If your company is facing an unannounced inspection (dawn raid), an investigation file, or a draft/decision that may lead to significant fines, the first hours matter. I help management teams and in-house counsel handle the inspection lawfully, protect the company’s rights, and prepare the next procedural steps, including a realistic appeal strategy.
Informațiile sunt generale și nu înlocuiesc consultanța juridică. Contează faptele, actele și cronologia.
When you may need this
- You receive an inspection order and inspectors arrive without notice (dawn raid).
- You are asked to provide immediate access to premises, documents, e-mails, or devices.
- Inspectors request interviews or written statements from staff on the spot.
- Your team is unsure what can be copied, sealed, or removed, and what objections you can raise.

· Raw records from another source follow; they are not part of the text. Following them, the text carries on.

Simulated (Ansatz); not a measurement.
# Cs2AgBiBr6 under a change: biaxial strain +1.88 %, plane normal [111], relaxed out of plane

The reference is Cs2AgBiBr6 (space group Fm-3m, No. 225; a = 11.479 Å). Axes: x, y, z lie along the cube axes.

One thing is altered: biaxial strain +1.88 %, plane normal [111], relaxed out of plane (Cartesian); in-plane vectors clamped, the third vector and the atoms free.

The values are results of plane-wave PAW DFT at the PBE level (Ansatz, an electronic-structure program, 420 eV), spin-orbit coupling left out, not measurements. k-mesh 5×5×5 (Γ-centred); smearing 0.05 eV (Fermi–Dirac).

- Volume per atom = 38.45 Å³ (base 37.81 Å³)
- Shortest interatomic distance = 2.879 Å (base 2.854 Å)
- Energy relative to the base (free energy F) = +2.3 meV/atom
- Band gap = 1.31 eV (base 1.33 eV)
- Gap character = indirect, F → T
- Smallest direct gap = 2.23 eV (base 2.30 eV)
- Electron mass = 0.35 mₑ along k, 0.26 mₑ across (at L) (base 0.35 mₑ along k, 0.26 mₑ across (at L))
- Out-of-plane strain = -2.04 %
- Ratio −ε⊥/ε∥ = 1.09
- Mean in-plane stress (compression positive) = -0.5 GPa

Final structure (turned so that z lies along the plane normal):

- You receive requests for information (RFIs) with short deadlines.
- You suspect the case is cross-border (EU competition issues) or part of a broader sector inquiry.
- You receive a statement of objections, draft decision, or a decision imposing fines/remedies.
- You need a coordinated internal response (legal, IT, compliance, HR, PR) without creating additional risk.
What we do, step by step
- Rapid intake: clarify the inspection basis, scope, and immediate risks; set an internal command chain.
- On-site assistance (when possible): supervise interactions, document requests, copying, and seals; keep a defensible log of events.
- Document & data handling: help the team respond lawfully, avoid over-disclosure, and preserve evidence for later defence.
- Privilege & confidentiality review: identify sensitive/privileged materials and raise objections or procedural safeguards where available.
- Staff guidance: practical dos & don’ts for interviews, questions, e-mail searches, and internal communications.
- Post-raid triage: secure copies of what was taken, map the facts, build a timeline, and identify key legal theories.
- Investigation phase: help draft responses to RFIs and procedural submissions; prepare the defence package and evidence strategy.
- Decision phase: review the draft/decision, quantify exposure, and plan appeal options (including interim measures where relevant).
Documents/information useful for the first assessment
| Document | Why it matters | Notes |
|---|---|---|
| Inspection order (and any court authorisation, if provided) | Defines the scope and legal basis of the inspection | Send scans/photos ASAP and keep originals safe |
| Inspection minutes, seals, and inventory of copied/collected data | Shows what happened and what evidence was obtained | Keep a contemporaneous internal log as well |
| Requests for information (RFIs) and correspondence with the authority | Deadlines and scope for follow-up obligations | Centralise all communication in one channel |
| Relevant contracts, policies, and internal communications relevant to the suspected conduct | Core defence evidence and context | Preserve data; avoid retroactive edits |
| Compliance programme materials (training, audits, reports) | Can matter for risk analysis and remediation strategy | Provide the current version and history if available |
Risks & common mistakes
- Deleting messages/files or “cleaning up” devices after inspectors arrive.
- Uncoordinated staff answers, speculation, or inconsistent explanations.
- Providing more material than requested (over-disclosure) without a review plan.
- Failing to document what was searched, copied, sealed, or asked during interviews.
- Discussing the case internally in ways that create damaging written records.
- Missing RFI deadlines or sending rushed answers without verification.
- Ignoring cross-border implications (group reporting, compliance, reputational risk).
FAQ
What should we do in the first 30 minutes of a dawn raid?
Confirm who is inspecting, obtain the inspection documents, notify internal decision-makers, and implement a single point of contact for all requests. Start a written log immediately and avoid any deletion or “cleanup” actions.
Can inspectors copy e-mails and take devices?
Authorities typically have powers to examine and copy business records within the legal framework and within the inspection scope. The exact limits depend on the inspection documents and the applicable rules, so the response should be managed case-by-case.
Do employees have to answer questions on the spot?
Inspectors may ask questions about facts within the purpose of the inspection. The safest approach is a coordinated process: identify who answers, ensure accuracy, and avoid guesses; unclear points should be checked and answered through the formal channels when appropriate.
How do we handle legally privileged or confidential material?
Privilege and confidentiality rules can apply depending on the type of document and the applicable legal regime (national/EU). The practical goal is to identify sensitive material quickly, raise objections or safeguards, and keep a clear record of what was claimed and why.
Can we challenge a fine or decision and still work with the authority?
Yes. Defence and cooperation are not mutually exclusive, but they must be planned. The key is to avoid admissions you cannot support, meet procedural duties carefully, and build a defensible record for any appeal.